Massachusetts is Home to the Best Sushi Restaurant in the Country
Massachusetts is famous for many things. Its place in American history, its iconic sports teams, and even that terrible accent, which only a tiny amount of us have by the way.
Besides the obvious notable traits, Massachusetts also has quite the culinary scene. From world-class steakhouses in Boston to farm-to-table delicacies in the Berkshires, foodies in Massachusetts have a variety to choose from, however, no Massachusetts cuisine is more renowned than its fresh seafood.
Now when you think of Massachusetts and fresh seafood, you're likely not thinking about Sushi. In the greater Boston area alone there are 304 sushi restaurants let alone the rest of the state, which yes, does exist. Even though sushi might not be the first thing you think of when Massachusetts cuisine comes to mind, some of the most sought-after Bluefin tuna in the world is caught off the coast of Gloucester.
Recently, the lifestyle website Time Out compiled a list of the 23 Best Sushi Restaurants in America and one of the most popular sushi restaurants in Massachusetts was at the top of the list.
Most Popular Sushi Restaurant in Massachusetts Top List of Best in U.S.

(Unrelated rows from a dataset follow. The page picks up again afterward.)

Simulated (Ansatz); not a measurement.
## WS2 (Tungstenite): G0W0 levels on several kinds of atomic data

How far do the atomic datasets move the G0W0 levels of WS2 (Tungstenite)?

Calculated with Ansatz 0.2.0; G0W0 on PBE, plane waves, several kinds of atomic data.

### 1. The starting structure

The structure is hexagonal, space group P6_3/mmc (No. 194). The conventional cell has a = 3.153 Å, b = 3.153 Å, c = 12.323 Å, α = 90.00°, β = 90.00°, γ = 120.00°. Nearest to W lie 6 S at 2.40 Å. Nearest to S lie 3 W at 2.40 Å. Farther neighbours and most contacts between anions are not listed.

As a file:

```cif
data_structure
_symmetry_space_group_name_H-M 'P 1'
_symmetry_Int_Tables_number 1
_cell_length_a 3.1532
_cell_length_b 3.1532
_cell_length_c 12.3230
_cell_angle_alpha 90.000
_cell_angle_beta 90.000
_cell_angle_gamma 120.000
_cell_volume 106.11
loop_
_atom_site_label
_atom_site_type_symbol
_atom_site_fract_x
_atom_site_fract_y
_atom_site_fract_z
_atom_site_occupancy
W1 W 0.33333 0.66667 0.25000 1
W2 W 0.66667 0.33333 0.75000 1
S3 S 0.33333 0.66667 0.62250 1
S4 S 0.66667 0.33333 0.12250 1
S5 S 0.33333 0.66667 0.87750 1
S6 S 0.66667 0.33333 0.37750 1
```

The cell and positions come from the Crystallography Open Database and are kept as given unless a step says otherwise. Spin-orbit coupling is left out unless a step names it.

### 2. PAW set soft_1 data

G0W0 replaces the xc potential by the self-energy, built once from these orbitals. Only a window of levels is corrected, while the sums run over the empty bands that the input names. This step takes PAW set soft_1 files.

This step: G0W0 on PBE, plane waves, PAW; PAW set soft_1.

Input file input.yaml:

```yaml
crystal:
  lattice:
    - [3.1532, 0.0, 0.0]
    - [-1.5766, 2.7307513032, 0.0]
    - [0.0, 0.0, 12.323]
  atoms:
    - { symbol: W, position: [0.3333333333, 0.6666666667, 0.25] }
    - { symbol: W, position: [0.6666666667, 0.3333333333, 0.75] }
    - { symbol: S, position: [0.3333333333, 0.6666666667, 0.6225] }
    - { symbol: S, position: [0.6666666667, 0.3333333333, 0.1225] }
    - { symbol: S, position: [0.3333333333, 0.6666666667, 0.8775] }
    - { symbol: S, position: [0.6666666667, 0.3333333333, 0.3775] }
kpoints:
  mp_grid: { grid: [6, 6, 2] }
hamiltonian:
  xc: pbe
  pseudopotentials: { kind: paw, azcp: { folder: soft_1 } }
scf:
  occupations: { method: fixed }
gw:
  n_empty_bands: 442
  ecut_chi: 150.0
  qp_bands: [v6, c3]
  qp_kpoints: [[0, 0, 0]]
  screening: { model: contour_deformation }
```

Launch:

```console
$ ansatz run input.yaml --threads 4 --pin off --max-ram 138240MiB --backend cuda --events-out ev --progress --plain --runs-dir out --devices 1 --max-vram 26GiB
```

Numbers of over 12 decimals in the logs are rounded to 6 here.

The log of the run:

Coming in at number four on this prestigious list is O Ya, an insanely popular eaterie in the Leather District.
The restaurant is famous for its nightly omakase dinner, which is a chef’s-choice menu of 20 courses featuring a variety of unique nigiri, sashimi, and cooked dishes. Buyer beware, these meals can run you around $300, so California roll lovers need not apply.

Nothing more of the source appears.